Today two thousand players encountered once again how fragile our whole server setup sometimes is and how an unlikely chain of events can cause major issues. In this talk I want to shed some light on how the chain started moving.
Start of the journey: The chat user list
We are currently investigating CPU load issues in the client which we could track down to updates of the chat user list in #aeolus. If you open the chat tab you see a partial list of users, as not the whole list fits to the screen.
We are using a
ListView component from our UI framework for this. Each row or
ListItem (a user or a group name) is one element in this list view. However, it would be very memory hungry, if the application would render each chat user's list item (~2000 on peak times) if you can only see a few dozen of them.
Therefore the list view component only holds a pool of list items that you can actually see and re-uses / redraws / repopulates them as the list changes.
When profiling the application I could observe hundreds of thousands of updates to the list over a period of 10-15 minutes with about 2.000 users logged in to the chat. Something was causing massive changes to the user list and we couldn't find a reason.
Mass changes out of nowhere
On a different topic we noticed an increasing number of errors when trying to login to the IRC on peak times for no obvious reason as well. Sometimes it took multiple minutes to login.
But then somebody using a regular IRC client looked into the logs and found an interesting thing: a lot of people were logging in and out in a very short period with the quit message "Max SendQ exceeded". A little bit of googling revealed, that this error message was thrown, when the IRC server sends data to the client, and the client doesn't load it fast enough.
Using the incredibly long chat log history of our moderators we were able to track down these errors to their first occurences to October 2019 when we roughly breached 1900 users online at once. Since then FAF has been growing (up to 2200 users online at peak) and so grew the problem as well.
So there is a coincidence between the SendQ exceeded error and the amount of relogin/logouts. Now we tried to connect the dots:
- Whenever you join a channel you receive the list of users in this channel.
- If this list goes beyond a certain size the error pops up.
- The error caused lots of logins/logouts.
- Each of these events caused the chat user list to update multiple times.
So the idea was: If we could solve the IRC error, we might solve / reduce the users CPU load. A potential solution was to increase the buffer size before the server sends the error message.
The IRC restart of Doom
The situation was perfect: 2000 users online. A configuration change. All users would automatically reconnect. We could live-test if the change would make the server go away or persist.
So we flipped the switch and restarted the IRC server.
We could observe the IRC numbers rising up from 0 to 1400 and then it drastically stopped. 600 users lost. What happened?

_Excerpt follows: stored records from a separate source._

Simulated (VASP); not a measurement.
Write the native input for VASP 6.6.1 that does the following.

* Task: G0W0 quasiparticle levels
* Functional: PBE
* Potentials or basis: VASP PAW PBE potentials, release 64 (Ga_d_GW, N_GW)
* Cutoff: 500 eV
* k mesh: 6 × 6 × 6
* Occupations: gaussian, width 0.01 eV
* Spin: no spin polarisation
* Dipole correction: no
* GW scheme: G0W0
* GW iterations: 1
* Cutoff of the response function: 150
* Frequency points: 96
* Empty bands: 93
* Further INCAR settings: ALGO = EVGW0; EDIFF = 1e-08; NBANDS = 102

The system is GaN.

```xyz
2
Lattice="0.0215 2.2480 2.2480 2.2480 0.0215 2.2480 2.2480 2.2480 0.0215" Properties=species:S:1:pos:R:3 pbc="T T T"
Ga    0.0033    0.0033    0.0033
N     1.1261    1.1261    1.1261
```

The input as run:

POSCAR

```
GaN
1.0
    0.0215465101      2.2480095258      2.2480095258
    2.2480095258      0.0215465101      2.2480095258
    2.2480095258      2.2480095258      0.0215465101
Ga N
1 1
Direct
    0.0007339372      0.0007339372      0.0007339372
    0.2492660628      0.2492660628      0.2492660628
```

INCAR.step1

We expected the IRC reconnect to be simple and smooth. But when did anything ever went smooth? A look into the server console showed all cores at 100% load, most utilization by the API and our MySQL database. WTF happened?
The cache that cached too late
The FAF client has a few bad habits. One of them is, that it downloads information about all clans of all people online in the chat. This is a simplified approach to reduce some complexity.
Since we only have a few dozen active clans, that would only be a few dozen simple calls which would/should be in cache already. Or so we thought.
As it turns out, the caching didn't work as intended. The idea behind the caching is the following: You want to lookup a clan XYZ. First you look into the cache, and if you don't find it here, you ask our API. Asking the API does take a few dozen milliseconds.
But what happens, if you have 10 players from the same clan? You should look it up in the cache, and if you don't find it there, you would query it once, right? Well that's what we expected. But since the first API lookup wasn't finished when looking up the clan for 2nd to 10th time, each of these lookups would also ask the API.
Now imagine 2000 users querying the clans for every player with a clan tag (~200?). Boom. Our API and our database are not meant to handle such workloads. It didn't crash, but it slowed down. And it took so much CPU while doing this, that there wasn't much CPU left for the other services. It took the server roundabout 20 minutes to serve all requests and go back to normal.
Once we spotted that bug, it was an easy fix. As it turns out we just needed a
sync=true to particular cases. Problem solved. Why oh why is this not the default? Well, as it turns out this option was added in a later version of our Spring framework and due to backwards compatibility it will always be an opt-in option. Ouchy.
We saw it again: IRC sucks (well we all knew that before right?). But it seems like the IRC configuration change fixed the SendQ exceeded error. Yay, we actually might reduce the CPU usage for our players.
Also we now know that synchronized caching should be the default, at least in the FAF client
Unfortunately it was revealed again that the FAF api can't handle ultra-high workloads. Unfortunately limiting the amount of available CPUs in Docker does not work in out setup. Further solutions need to be evaluated (e.g. circuit breakers).
Recap and next steps
So now we know that restarting the IRC server can be a dangerous thing. So would I do it again? Hell yes. I know it sucks for the playerbase if the server is having massive lags due to running into CPU limit. But today we learned so much about what our software architecture is capable and where we have weaknesses.
We can use this to improve it. And we need to. FAF is growing more than I've ever expected. In the last 12 months our average-online-playerbase grew by ~300 users with the latest peak being 2200 users. When we moved to the new server beginning of the year I thought that our new server can handle around 3000 users, but as it turns out there is more to do.